NLSolve performance 32 vs 64 bits

Hi,

For an application with NLsolve.jl I ran into an OutOfMemoryError(), so I decided to try using single instead of double precision in order to reduce the memory footprint (approach similar to machine learning on GPU’s). However, this appears to be slower and make a lot more allocations than the 64-bit version. Is it possible that some internals on NLsolve.jl only use double precision which in turn leads to a lot of type conversions? Or maybe its some other issue like type assertions that tanks the performance?

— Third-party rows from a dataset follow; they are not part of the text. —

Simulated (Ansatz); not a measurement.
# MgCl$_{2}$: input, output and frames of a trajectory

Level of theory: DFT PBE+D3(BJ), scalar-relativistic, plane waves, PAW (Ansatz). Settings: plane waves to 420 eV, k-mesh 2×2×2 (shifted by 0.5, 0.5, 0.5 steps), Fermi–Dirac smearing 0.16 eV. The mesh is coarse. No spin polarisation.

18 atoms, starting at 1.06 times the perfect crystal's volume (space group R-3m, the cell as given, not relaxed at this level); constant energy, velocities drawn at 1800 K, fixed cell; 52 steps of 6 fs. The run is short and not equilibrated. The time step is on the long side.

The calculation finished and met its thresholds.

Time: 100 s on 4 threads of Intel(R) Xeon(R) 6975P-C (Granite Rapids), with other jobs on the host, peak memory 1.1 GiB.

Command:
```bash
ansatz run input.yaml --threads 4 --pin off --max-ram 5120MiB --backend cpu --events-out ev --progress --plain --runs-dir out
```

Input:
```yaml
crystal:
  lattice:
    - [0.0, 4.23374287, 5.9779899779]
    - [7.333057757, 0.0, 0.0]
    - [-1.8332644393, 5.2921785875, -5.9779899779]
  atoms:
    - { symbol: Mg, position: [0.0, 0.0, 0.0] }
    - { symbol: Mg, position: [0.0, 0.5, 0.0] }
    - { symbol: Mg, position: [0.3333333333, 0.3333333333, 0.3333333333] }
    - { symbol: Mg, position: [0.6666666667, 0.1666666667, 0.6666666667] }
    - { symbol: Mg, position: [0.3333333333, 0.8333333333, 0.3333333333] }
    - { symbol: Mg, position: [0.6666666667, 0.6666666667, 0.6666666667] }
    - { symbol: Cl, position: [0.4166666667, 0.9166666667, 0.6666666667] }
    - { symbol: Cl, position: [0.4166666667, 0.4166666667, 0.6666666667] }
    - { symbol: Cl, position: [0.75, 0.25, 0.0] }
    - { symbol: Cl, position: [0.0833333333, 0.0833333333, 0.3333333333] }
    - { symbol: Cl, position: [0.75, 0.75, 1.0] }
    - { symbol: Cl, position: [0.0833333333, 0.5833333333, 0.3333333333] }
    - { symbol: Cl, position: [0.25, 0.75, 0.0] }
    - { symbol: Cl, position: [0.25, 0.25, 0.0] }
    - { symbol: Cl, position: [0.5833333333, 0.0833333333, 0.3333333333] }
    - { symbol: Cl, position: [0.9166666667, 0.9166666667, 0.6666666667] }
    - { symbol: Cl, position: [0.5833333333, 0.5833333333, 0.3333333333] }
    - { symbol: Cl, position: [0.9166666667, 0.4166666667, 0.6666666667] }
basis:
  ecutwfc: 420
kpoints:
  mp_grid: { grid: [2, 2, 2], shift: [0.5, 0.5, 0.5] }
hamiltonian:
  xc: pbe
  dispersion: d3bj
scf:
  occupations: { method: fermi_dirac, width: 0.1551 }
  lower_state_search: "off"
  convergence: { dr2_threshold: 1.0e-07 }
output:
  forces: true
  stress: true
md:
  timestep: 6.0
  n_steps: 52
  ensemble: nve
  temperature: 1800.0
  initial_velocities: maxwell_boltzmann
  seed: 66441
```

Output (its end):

Below there is a MWE that tries this for the example on the NLsolve homepage.

using NLsolve
using BenchmarkTools

function f!(F, x)
    F[1] = (x[1]+3)*(x[2]^3-7)+18
    F[2] = sin(x[2]*exp(x[1])-1)
    return F
end

let
    x0 = [ 0.1; 1.2]
    F = similar(x0)
    @assert isequal(typeof(f!(F, x0)), Array{Float64,1})
    res = nlsolve(f!, x0)
    @info "64-bits: $(res.f_calls) f_calls, $(res.g_calls) g_calls"
    display(@benchmark nlsolve($f!, $x0))
end

let
    x0 = Float32.([ 0.1; 1.2])
    F = similar(x0)
    @assert isequal(typeof(f!(F, x0)), Array{Float32,1})
    res = nlsolve(f!, x0)
    @info "32-bits: $(res.f_calls) f_calls, $(res.g_calls) g_calls"
    display(@benchmark nlsolve($f!, $x0))
end

and the results:

[ Info: 64-bits: 5 f_calls, 5 g_calls
BenchmarkTools.Trial: 
  memory estimate:  5.45 KiB
  allocs estimate:  66
  --------------
  minimum time:     4.475 μs (0.00% GC)
  median time:      4.638 μs (0.00% GC)
  mean time:        5.269 μs (9.68% GC)
  maximum time:     694.599 μs (98.82% GC)
  --------------
  samples:          10000
  evals/sample:     7
[ Info: 32-bits: 30 f_calls, 4 g_calls
BenchmarkTools.Trial: 
  memory estimate:  746.59 KiB
  allocs estimate:  7971
  --------------
  minimum time:     570.446 μs (0.00% GC)
  median time:      578.320 μs (0.00% GC)
  mean time:        641.458 μs (8.87% GC)
  maximum time:     4.567 ms (86.10% GC)
  --------------
  samples:          7792
  evals/sample:     1

SIAMFANLEquations.jl will let you do single precision linear algebra and double precision everything else. There is an example in the Chapter2s notebook and in the docstrings. Storing the Jacobian in Float32 will cut the linear algebra work by a factor of two and usually cost nothing in nonlinear performance or accuracy of the solution.

Doing this pays off best when the Jacobian is large and dense (1000 x 1000 or more). I’m working on a Newton-GMRES implementation where this may save some work in orthogonalization if the problem is large and you need many Krylovs/Newton.

If you try that, please let me know how it turned out.